Reinforcement learning requires a reward function, and designing good reward functions for manipulation tasks is notoriously difficult. How do you assign a scalar reward to "fold a towel neatly"? Behavioral cloning (BC) sidesteps this problem entirely: instead of learning from rewards, we learn from demonstrations.

Given a dataset of expert demonstrations D = {(o_i, a_i)}_i=1..N — pairs of observations and the actions the expert took — BC reduces robot learning to supervised regression:

min θ E (o, a) ~ D [||f θ (o) - a|| 2]

This is just mean squared error. Train a neural network f_θ to predict the expert's action given the observation. Simple, stable, and fast to train. But two fundamental problems make naive BC unreliable for robotics:

Problem 1: Compounding errors (covariate shift). During training, the network sees observations from the expert's state distribution. During deployment, the robot executes its own (imperfect) actions, drifting to states the expert never visited. Small prediction errors compound — the robot enters unfamiliar territory, makes larger errors, enters even more unfamiliar territory, and the policy diverges catastrophically. A tiny angular error at step 1 becomes a 10cm position error by step 50.

Problem 2: Mode averaging. Consider a robot that needs to go around an obstacle. Half the demonstrations go left, half go right. Both are valid. But the MSE loss, which averages over these modes, predicts the mean action — which goes straight into the obstacle. When the demonstration distribution is multimodal (multiple valid behaviors for the same observation), regression to the mean produces behavior that matches none of the modes.

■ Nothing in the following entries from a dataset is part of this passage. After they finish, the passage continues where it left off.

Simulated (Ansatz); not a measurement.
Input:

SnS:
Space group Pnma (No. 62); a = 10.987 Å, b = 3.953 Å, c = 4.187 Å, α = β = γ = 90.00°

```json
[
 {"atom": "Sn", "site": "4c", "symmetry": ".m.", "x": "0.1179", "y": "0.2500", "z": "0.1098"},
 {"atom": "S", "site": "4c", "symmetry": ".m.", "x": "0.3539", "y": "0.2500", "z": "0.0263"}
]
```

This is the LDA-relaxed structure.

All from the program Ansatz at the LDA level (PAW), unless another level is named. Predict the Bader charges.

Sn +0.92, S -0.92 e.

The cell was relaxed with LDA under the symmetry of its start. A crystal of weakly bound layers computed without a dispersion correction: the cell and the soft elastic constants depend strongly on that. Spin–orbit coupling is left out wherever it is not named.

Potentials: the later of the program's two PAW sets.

💡 Mode averaging is the killer problem

Compounding errors can be mitigated with more data and DAgger-style online correction. But mode averaging is a fundamental limitation of the MSE loss — it cannot represent multimodal action distributions. This is what motivates the entire next section on generative models. We need policies that can represent and sample from multi-modal distributions, not just predict the mean.

python

import torch
import torch.nn as nn

class BCPolicy(nn.Module):
    """Naive behavioral cloning policy — MSE regression."""
    def __init__(self, obs_dim, action_dim, hidden=256):
        super().__init__()
        self.net = nn.Sequential(
            nn.Linear(obs_dim, hidden), nn.ReLU(),
            nn.Linear(hidden, hidden), nn.ReLU(),
            nn.Linear(hidden, action_dim),
        )

    def forward(self, obs):
        return self.net(obs)

# Training loop
policy = BCPolicy(obs_dim=64, action_dim=6)
optimizer = torch.optim.Adam(policy.parameters(), lr=1e-4)

for batch in dataloader:
    obs, expert_action = batch["observation"], batch["action"]
    predicted_action = policy(obs)
    loss = nn.functional.mse_loss(predicted_action, expert_action)
    optimizer.zero_grad()
    loss.backward()
    optimizer.step()

# Problem: if demonstrations contain both "go left" and "go right"
# for the same observation, the policy learns "go straight" (average)
# which may be catastrophically wrong.

Both problems point in the same direction: we need action predictions that are not single points but rather distributions. If the policy can represent "go left with 50% probability, go right with 50% probability," mode averaging disappears. And if the policy outputs a chunk of future actions rather than a single timestep, compounding errors are reduced. These insights lead us to generative models.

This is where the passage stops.